When the world stopped spinning, the yacht had a 17-square-meter hole in
the deck where the mast had ripped out. No longer seaworthy, the boat was a
total loss. Autissier was airlifted to a frigate after enduring three days
in the exposed vessel.
Autissier had an insurance policy to cover such disaster, but at current
prices it will cost 7 to 8 million French francs ($1.16 million US) to
replace the yacht and its gear. Autissier won't commit to future plans. She
has sworn off singlehanded racing in the Southern Ocean, leaving open the
next chapter of her adventurous life. Saying she is not in a hurry,
Autissier added, "It can be anything. The page is white."
Despite Autissier's efforts to scuttle her boat, however, emergency beacons
continued to transmit for days after the incident. The yacht was still
afloat -- and a hazard to mariners. PRB's wreckage, tucked invisibly
between towering waves, would be impossible to see by the few vessels
transiting that remote stretch of sea.
It was a poignant and inglorious end for Autissier's yacht. PRB had sailed
her final voyage. Yet Autissier looked at the situation with courage and
pragmatism. "Of course I'm very sad about my boat," she said. "But to be
alive is better." -- Betsy Crowfoot, Quokka Sports Staff
For Crowfoot's full story:
MATT JONES' RACING TRIVIA
Question: Which sailor has won the Star World Championships the most times?
a) Bill Buchan
b) Paul Elvstrom
c) Lowell North
d) Tom Blackaller
e) Buddy Melges
f) Dennis Conner
The answer can be found near the end of this issue of 'Butt.

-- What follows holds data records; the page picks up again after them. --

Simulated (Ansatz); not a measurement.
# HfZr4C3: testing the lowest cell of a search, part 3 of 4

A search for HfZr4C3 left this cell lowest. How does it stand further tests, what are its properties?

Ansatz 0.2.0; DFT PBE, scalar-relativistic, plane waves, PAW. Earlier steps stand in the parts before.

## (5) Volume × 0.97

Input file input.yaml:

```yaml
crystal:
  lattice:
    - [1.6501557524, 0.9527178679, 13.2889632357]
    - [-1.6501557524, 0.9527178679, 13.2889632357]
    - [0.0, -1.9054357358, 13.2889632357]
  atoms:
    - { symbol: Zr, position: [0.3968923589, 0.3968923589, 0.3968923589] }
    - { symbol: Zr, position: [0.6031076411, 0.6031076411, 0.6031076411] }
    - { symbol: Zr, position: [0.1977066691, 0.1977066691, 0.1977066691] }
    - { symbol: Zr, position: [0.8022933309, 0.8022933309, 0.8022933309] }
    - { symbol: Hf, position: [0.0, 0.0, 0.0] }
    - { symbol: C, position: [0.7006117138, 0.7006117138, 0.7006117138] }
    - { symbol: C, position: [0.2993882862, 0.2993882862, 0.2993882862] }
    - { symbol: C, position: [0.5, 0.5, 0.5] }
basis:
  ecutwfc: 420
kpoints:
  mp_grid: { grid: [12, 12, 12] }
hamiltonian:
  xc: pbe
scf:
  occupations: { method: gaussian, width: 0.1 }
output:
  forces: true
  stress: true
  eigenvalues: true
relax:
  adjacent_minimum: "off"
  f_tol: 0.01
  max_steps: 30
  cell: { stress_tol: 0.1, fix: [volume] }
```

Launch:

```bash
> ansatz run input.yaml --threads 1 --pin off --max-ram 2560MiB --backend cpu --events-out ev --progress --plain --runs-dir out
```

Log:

PRIMM, NV -- Bob Dill and Bob Schumacher from Burlington, VT again extended
the landsailing world speed record to 116.7 mph on Ivanpah Dry Lake, just
across the Calif/NV border south of Las Vegas, NV. Many runs in steady 30
mph winds saw several attempts in the 110-112 mph range. Surprising after
that day the digital GPS receiver was checked on board the "Iron Duck" and
it read 119 mph. Wind angles were approximately 120 degrees from the true
wind. Iron Duck is slight asymmetrical, 1600 lbs, and was using a 88 sq ft
solid wing that day without a 12 sq ft flap. -- Mark Harris, NALSA scorekeeper
Web site http://www.nalsa.org
LETTERS TO THE CURMUDGEON
I read most of the e-mail (except jokes), but simply can't publish them
all. Those that are published are routinely edited for clarity, space (250
words max) or to exclude personal attacks.
-- From Kimball Livingston -- Just for our mutual sense of the record, re.
the information forwarded to you about the Doublehanded Farallones Race.
The sponsor is the Bay Area Multihull Association (BAMA), which borrows the
facilities of the Golden Gate Yacht Club for the event. I don't know
whether it's unique bad luck or something malignant, but this very popular
and satisfying event has the worst history of death-by-sailing of any
contest in Northern California (and, I suspect, on the entire West Coast).
-- From Colin Case -- Happy 300th !! And just a day before April Fool's.
You can be pleased (along with Frank Whitton) that a 'Butthead Tee Shirt
made it's debut at the Reunion Arena in Dallas. Most likely not the first
one to see a NHL game, but probably the first one to do so in Texas. (The
home team lost.) My crew and I are trying to convince the rest of them to
get Camet shorts along with us leaders in the van. My very best wishes,
kind regards, and many, many more 'Butts,
49ER EUROPEAN GRAND PRIX SERIES
In 1999, the 49er European Grand Prix Series will consist of four high
profile events, held in the following countries -Italy - France Germany -
. MAY 13-16 Sardinia; 20-23 Bandol
. AUGUST 19-22 Eckernforde; 25-28 Goteborg
. A fifth event may be added on the 12-15th of August.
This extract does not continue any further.